Attention Mechanism

Long Short-Term Memory (LSTM) models have substantially improved the capabilities of Recurrent Neural Networks (RNNs). However the attention mechanism represents a significant advancement to make these models even better. The core idea behind attention is to enable the model at each step to selectively focus on a subset of relevant information from a larger pool of data.

Take this model, inputs and outputs for example:

The encoder here needs to memorize this long sequence into one vector, and the decoder has to process this vector to generate the translation. If a human were to translate this sentence, he/she wouldn't read the whole sentence and memorize it then try to translate it. He/she translates a part at a time. We can also see that the performance of this model decreases as sentence length increases. Here, the $x$ axis is sentence length, blue indicates is the normal model, while green is the model with attention mechanism:

For another example, when an RNN generates a description for an image, it might selectively concentrate on different segments of the image for each word it produces. This technique has been successfully implemented by Xu et al. (2015), and it provides an excellent entry point for those interested in exploring attention mechanisms. The attention mechanism has yielded exciting results across various applications, indicating that its potential is far from being fully tapped.

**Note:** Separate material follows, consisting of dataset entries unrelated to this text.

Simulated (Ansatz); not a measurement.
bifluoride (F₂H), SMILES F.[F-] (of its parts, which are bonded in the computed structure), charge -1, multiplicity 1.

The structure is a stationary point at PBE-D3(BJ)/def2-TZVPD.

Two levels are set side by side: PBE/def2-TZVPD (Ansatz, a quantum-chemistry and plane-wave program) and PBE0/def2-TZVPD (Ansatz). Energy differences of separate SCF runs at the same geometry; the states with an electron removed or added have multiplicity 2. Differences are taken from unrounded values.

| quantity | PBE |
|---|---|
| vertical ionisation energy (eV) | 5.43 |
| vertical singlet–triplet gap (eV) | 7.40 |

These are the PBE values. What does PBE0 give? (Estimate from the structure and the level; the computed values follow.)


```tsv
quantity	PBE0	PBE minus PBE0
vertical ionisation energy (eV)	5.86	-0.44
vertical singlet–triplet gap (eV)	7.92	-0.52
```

Sequence models benefit from the integration of attention mechanisms, which guide the model's focus through a sequence of inputs. This approach is particularly effective in tasks such as speech recognition, where it aids the model in processing audio data more efficiently. At first, the attention model was developed for machine translation but other applications like computer vision and new architectures like the Neural Turing machine have been developed using attention mechanisms aswell.

The attention model was described in these papers:

Bahdanau et. al., 2014. Neural machine translation by jointly learning to align and translate

Xu et. al., 2015. Show, attend and tell: Neural image caption generation with visual attention

Understanding Attention Models

Sequence to sequence models, utilizing encoders and decoders, have been a standard approach until the introduction of attention mechanisms, which have significantly enhanced their performance. Suppose that our encoder is a bidirectional RNN:

Bidirectional RNN

The encoder receives a sentence in French and generates a representative vector. To produce the first word in English, "Jane," the decoder, also an RNN, needs to determine which parts of the French sentence are relevant. The model computes attention weights to focus selectively on the important words, in this case "Jane", "visite" and "l'Afrique". These weights dictate the model's focus at each step of the translation process, as shown below:

The model continues until it reaches an end-of-sequence marker <EOS>. For notation, $\alpha^{<3, t>}$ is the weight that the decoder RNN at step 3 should be paying attention to French word at time step $t$ . Here, the attention weights $\alpha^{<1,1>}, \alpha^{<1,2>}, \alpha^{<1,3>}$ illustrate the model's focus points. For each English word generated, a set of attention weights controls the focus on the corresponding French words:

And so to generate any word there will be a set of attention weights that controls which words we are looking at right now.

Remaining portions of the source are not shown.